Mr. [John] Cogan has just written a riveting, massive book, “The High Cost of Good Intentions,” on the history of entitlements in the U.S., and he describes how in 1972 the Senate “attached an across-the-board, permanent increase of 20% in Social Security benefits to a must-pass bill” on the debt ceiling. President Nixon grumbled loudly but signed it into law. In October, a month before his re-election, “Nixon reversed course and availed himself of an opportunity to take credit for the increase,” Mr. Cogan says. “When checks went out to some 28 million recipients, they were accompanied by a letter that said that the increase was ‘signed into law by President Richard Nixon.’ ”
The Nixon episode shows, says Mr. Cogan, that entitlements have been the main cause of America’s rising national debt since the early 1970s. Mr. Trump’s pact with the Democrats is part of a pattern: “The debt ceiling has to be raised this year because elected representatives have again failed to take action to control entitlement spending.”

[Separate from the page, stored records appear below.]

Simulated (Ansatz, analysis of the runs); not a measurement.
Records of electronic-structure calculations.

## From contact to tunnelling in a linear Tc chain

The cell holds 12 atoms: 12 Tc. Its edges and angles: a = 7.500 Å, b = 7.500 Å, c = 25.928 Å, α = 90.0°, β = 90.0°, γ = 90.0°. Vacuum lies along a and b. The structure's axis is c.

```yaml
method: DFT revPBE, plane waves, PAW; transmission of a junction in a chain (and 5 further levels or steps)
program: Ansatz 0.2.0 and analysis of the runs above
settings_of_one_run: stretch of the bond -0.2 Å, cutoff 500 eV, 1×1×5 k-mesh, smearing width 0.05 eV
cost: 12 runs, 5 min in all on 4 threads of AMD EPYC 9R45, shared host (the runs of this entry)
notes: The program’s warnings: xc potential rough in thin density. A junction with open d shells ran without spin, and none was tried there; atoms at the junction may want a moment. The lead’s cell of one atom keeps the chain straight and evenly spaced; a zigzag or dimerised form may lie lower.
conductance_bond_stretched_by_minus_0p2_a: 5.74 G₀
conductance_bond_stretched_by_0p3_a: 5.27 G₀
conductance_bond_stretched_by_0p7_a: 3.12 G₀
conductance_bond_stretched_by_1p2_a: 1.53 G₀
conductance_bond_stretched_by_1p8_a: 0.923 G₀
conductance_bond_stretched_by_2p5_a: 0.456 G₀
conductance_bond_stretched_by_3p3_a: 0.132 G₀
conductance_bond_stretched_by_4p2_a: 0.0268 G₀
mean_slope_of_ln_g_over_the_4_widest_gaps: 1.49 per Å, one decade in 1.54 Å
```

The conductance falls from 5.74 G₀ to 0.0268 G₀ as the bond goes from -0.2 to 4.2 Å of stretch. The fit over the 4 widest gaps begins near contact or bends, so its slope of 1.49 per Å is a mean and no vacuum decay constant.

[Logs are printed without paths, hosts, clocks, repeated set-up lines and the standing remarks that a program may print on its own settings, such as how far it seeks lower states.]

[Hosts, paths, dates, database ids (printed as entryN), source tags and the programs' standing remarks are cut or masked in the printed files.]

A faculty member at Stanford’s Public Policy Program and a fellow at the university’s Hoover Institution, Mr. Cogan, 70, is one of those old-fangled American men who are always inclined to play down their achievements. The latest of his is the book that draws us together in conversation. To be published later this month by Stanford University Press, it is a 400-page account of how federal entitlement programs evolved across two centuries “and the common forces that have been at work in causing their expansion.”